The question is, where do we go from here?

First off, I don’t believe either will blow up Modern and take over, and as a result I don’t believe the current prices are here to stay. Players and dealers will dig these up over the next few weeks and months, and the price will slowly come down as players realize that they won’t be taking over the entire format anytime soon. If you don’t need these to play a tournament right now, your wallet will thank you if you wait a few weeks or months before deciding to buy in.

But will you even need to? Will these two cards shake up Modern that much, or will they become simply another pair of cards that are sometimes good and other times hated out?

Sword of the Meek

Sword of the Meek

Let’s start with this one, because it’s a little more straightforward. Sword of the Meek forms a deadly combo with Thopter Foundry, with the Foundry sacrificing the Sword to create a 1/1, which conveniently brings the Sword back, netting its user 1 life and a Thopter. They then have the Sword ready to sacrifice again, and for every mana the user spends they get a Thopter and a point of life.

It’s a pretty brutal lockdown method, and closes out a game quickly while also taking its user out of burn range. Back when Extended held the place of Modern, Thopter Foundry was a pretty dominant strategy, slotting into several decks but most notably combining with the combo of Vampire Hexmage and Dark Depths to form a brutal one-two punch. With Muddle the Mixture available to transmute for missing pieces of either combo, the deck was an absolute powerhouse and was the bane of the format for long enough to land Sword of the Meek on the banlist when Modern was announced.

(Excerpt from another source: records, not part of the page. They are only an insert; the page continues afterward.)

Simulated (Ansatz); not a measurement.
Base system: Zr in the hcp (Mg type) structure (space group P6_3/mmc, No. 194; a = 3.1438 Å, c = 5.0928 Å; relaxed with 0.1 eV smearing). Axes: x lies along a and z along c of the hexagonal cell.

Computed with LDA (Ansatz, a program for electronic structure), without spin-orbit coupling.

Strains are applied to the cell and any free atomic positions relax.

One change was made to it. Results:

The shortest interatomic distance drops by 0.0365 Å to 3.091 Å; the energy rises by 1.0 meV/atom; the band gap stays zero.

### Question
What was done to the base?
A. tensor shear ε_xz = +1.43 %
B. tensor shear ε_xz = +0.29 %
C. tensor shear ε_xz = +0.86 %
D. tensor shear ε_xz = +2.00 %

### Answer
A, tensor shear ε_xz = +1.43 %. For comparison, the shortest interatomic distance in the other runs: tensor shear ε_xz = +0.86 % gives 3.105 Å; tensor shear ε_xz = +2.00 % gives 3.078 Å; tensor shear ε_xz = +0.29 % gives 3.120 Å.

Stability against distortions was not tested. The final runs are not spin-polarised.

So now Wizards has unleashed the Thopter menace back on us. What to do?

Thopter Foundry

Well, the first piece of advice I have is to not panic that this is going to ruin Modern. There are a lot of interesting ways to take the deck, from a lockdown Ensaring Bridge deck to a focused Tezzerator build with either Tezzeret, Agent of Bolas or Tezzeret the Seeker providing the namesake and the Thopter engine closing out games. Even in a more traditional control deck the combo gives it an extremely powerful endgame that if left alone will end the game rather quickly.

But it’s the “left alone” part of that statement that merits more consideration.

Add to that list Stony Silence. Yes, Thopter combo is still very powerful, but the important thing to remember is that this is not the Extended of 2010 when Gerry Thompson unleashed this monster on the world.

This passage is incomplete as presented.